And yet I think my fellow progressives ought to give Max Baucus and other members of the Senate Finance Committee a little breathing room as they labor to produce a health-care bill that can garner enough votes to pass the Senate.

Progressive politics is, in my view, a movement, not a monument. We cannot achieve perfection in this life, and if that is our goal we will always be frustrated. The right has far more modest goals: At every turn, its members seek to advance their power and protect privilege. I've never seen the Republican right oppose a tax cut for the rich because it wasn't generous enough; I've never seen them oppose a set of loopholes for corporate lobbyists because one industry or another wasn't included. The left, on the other hand, too often prefers a glorious defeat to an incremental victory.

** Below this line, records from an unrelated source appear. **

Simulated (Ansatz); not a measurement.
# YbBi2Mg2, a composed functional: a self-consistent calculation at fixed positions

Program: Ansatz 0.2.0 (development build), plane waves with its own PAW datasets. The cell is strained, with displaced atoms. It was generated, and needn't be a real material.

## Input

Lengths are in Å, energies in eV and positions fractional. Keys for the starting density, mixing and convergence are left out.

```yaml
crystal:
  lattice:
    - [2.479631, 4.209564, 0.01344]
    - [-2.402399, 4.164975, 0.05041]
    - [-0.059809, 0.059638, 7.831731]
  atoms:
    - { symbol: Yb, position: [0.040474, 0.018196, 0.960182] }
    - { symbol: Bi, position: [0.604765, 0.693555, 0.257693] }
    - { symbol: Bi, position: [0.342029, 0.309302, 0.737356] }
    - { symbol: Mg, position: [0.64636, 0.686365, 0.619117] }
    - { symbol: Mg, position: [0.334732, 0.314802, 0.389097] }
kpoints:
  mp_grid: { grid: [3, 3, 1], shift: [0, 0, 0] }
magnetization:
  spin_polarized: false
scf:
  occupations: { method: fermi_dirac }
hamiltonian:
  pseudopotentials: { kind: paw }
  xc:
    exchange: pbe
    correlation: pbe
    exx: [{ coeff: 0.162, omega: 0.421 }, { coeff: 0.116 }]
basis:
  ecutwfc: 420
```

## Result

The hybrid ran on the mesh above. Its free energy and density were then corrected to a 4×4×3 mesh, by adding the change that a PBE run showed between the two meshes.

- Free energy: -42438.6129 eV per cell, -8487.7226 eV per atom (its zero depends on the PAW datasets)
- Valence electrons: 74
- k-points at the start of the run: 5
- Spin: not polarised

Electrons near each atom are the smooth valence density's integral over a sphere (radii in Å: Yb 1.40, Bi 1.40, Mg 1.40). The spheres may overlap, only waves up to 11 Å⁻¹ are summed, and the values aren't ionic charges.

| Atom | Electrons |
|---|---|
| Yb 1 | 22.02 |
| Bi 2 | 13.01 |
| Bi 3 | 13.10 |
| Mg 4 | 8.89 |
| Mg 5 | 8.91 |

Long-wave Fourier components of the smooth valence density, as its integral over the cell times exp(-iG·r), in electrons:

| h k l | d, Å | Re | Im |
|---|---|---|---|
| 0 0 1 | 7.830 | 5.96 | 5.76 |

Our history teaches us otherwise. No self-respecting liberal today would support Franklin Roosevelt's original Social Security Act. It excluded agricultural workers -- a huge part of the economy in 1935, and one in which Latinos have traditionally worked. It excluded domestic workers, which included countless African Americans and immigrants. It did not cover the self-employed, or state and local government employees, or railroad employees, or federal employees or employees of nonprofits. It didn't even cover the clergy. FDR's Social Security Act did not have benefits for dependents or survivors. It did not have a cost-of-living increase. If you became disabled and couldn't work, you got nothing from Social Security...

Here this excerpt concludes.